Collabora Online Development Edition (CODE) install and config, and other useful related things.

I couldn’t find a good comprehensive doc on installing Collabora native packages on Linux, and I had my fair share of trial-and-error while doing it myself, so here we go, I’m doing an organized dump of my notes on the subject.

First things first

A couple of disclaimers and initial notes:

  • I’m dumping my notes for Collabora 21.06. This dump will probably be outdated in a while.
  • I’m installing stuff on a Debian stable system, from native repos/packages. No Docker, this is the footwork.
  • I’m also including additional stuff: SSL, nginx, MS fonts, and some useful (to me anyway) additional things that I had in my notes because I would always forget otherwise. Where I can (and remember, and/or it’s not just me having figured it out), I’m referring the sources of the particular step.
  • This dump is based on my trial-and-error setup process, so if you read this (and you are not me), your specific needs or circumstances can be different. (But feel free to ask and let’s figure stuff out together.)

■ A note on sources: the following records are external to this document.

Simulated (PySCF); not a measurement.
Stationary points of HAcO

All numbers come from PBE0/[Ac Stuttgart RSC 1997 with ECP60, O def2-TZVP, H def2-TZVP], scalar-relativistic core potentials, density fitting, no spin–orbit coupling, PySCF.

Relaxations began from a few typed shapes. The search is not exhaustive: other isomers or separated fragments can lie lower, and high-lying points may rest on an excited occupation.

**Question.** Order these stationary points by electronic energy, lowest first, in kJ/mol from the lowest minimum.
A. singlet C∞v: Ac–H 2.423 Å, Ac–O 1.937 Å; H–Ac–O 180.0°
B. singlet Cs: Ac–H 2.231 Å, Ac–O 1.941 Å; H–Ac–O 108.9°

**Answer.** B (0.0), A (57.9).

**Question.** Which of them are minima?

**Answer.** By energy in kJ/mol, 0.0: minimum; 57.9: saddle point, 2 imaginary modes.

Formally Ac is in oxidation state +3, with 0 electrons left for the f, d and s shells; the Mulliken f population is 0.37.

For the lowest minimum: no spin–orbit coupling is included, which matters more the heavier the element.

Having said (written) that, let’s get into it!

Step 1 (the easy step): base install

Extracted from the official guide.

1. Import the signing key

cd /usr/share/keyrings
sudo wget https://collaboraoffice.com/downloads/gpg/collaboraonline-release-keyring.gpg

2. Add CODE package repositories

Add to /etc/apt/sources.list.d/collaboraonline.sources:

Types: deb
URIs: https://www.collaboraoffice.com/repos/CollaboraOnline/CODE-debian11
Suites: ./
Signed-By: /usr/share/keyrings/collaboraonline-release-keyring.gpg

3. Install packages

sudo apt update && sudo apt install coolwsd code-brand

…And that’s about all the info the official docs contain.

Step 2: coolwsd config

Config is done in

/etc/coolwsd/coolwsd.xml

To make it work, the following variables need to be set properly (just look for these in the file):

memproportion

If you run Collabora on a shared system (e.g. next to Nextcloud), set it to smth low. Otherwise it can be high af.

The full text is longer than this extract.